Thomas Keller’s Northern California

Chef Thomas Keller owns seven restaurants – including The French Laundry in California and Per Se in New York, each with three Michelin stars – plus five bakeries.

Thomas Keller at his culinary garden.
Thomas Keller at his culinary garden. | Image: Rod McLean

“I’m the kind of person who likes rituals. The older I get, the more physically taxing this job is, so I have a physical trainer most mornings, but on Saturday I have the morning to myself. I always start with fresh pears and mangoes with Greek yoghurt and sunflower seeds while I read the newspapers on my back porch. There are four 75ft Douglas firs, two oaks, two Crape myrtles and a very tall hedge on our property in Yountville, so we get a forest-type feeling of seclusion.

For groceries I head off to Vallerga’s, an organic deli which has been going since 1947, in nearby Napa. Then I’ll get a lunchtime taco fix at La Taquiza, a Mexican restaurant owned by one of our former bakers at Bouchon Bakery. Back in Yountville, which is the perfect small town for walking and browsing, I like to call in at one of my favourite galleries, Ma(i)sonry. Its owner, Michael Polenske, has put together an amazing art collection in a relaxed space, where you can view the pieces while enjoying a glass or two of boutique wine, including his own from Blackbird Vineyards.

On Saturday afternoon I’ll head down to the Monterey peninsula for 18 holes of golf. It’s a beautiful drive. All week long I’m around a lot of people and then I jump in my white 1970 320 BMW, the first brand-new car I ever bought, and get to be an introvert for 200km.

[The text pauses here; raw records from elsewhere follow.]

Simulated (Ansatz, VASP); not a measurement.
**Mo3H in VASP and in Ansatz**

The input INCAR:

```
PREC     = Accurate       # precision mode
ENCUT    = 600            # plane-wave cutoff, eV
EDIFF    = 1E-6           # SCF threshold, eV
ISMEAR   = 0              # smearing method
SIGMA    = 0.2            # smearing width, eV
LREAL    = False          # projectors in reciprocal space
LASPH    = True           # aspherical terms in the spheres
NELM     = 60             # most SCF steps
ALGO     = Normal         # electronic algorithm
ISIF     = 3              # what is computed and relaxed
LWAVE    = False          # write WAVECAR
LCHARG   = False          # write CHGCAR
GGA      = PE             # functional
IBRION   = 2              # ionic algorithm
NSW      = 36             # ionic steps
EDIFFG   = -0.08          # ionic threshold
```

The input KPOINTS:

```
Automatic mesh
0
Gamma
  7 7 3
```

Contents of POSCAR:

There are several courses to choose from (Spyglass Hill, Poppy Hills, Spanish Bay) but my favourite is Pebble Beach – not just because it’s one of the most geographically breathtaking places on earth, with the mountains behind you and the ocean in front; it’s also a historic thing. You are walking on a course built in 1918, and everybody from Ben Hogan to Tiger Woods has played there. Normally, I’ll hook up with whoever’s around; you already have something in common, so there’s lots to talk about. Golf is a great distraction because it’s a four-and-a-half-hour commitment, and you can really focus on the moment.


I have a good workout afterwards at the Spanish Bay Club, followed by a steam and a massage. Then I’ll head home, make a fire and cook a one-pot roast chicken or throw a piece of salmon on the grill, and watch the 49ers match on TV with my fiancée Laura.

Sunday-morning grocery shopping means going just half a block away to our culinary garden. We have three acres of zucchini, broccoli, squash, broad beans – whatever’s in season – that supply all our local restaurants and my kitchen. I’ll talk to my culinary gardener, Tucker Taylor, and find out what’s ready to pick.

One of the things that first attracted me to opening a restaurant in northern California is the abundance of amazing produce grown by the farmers, ranchers, cheesemakers and foragers; people such as Connie Green at Wine Forest, who gets the best mushrooms, and Soyoung Scanlan, the exceptional cow’s and goat’s cheesemaker at Andante Dairy. I like to support farmers: I hate to think what would happen if everyone just bought from supermarkets.

San Francisco is the nearest big city so sometimes we’ll go to visit Corey Lee, my former chef de cuisine, at his amazing new restaurant, Benu, and then catch the Giants. There’s nothing quite like a good hot dog at a ball game.


In the evening, back at home, I will light a cigar. People always bring me cigars – I now have three humidors because I can’t smoke them fast enough. I like the time commitment, and it can lead to some wonderful conversations. I recently shared a bottle of single malt and some Fuentes Opus X cigars with Adam Tihany, who designed all our restaurants apart from French Laundry. If it’s a clear night, there’s nothing like sitting on the porch and watching the stars come out.”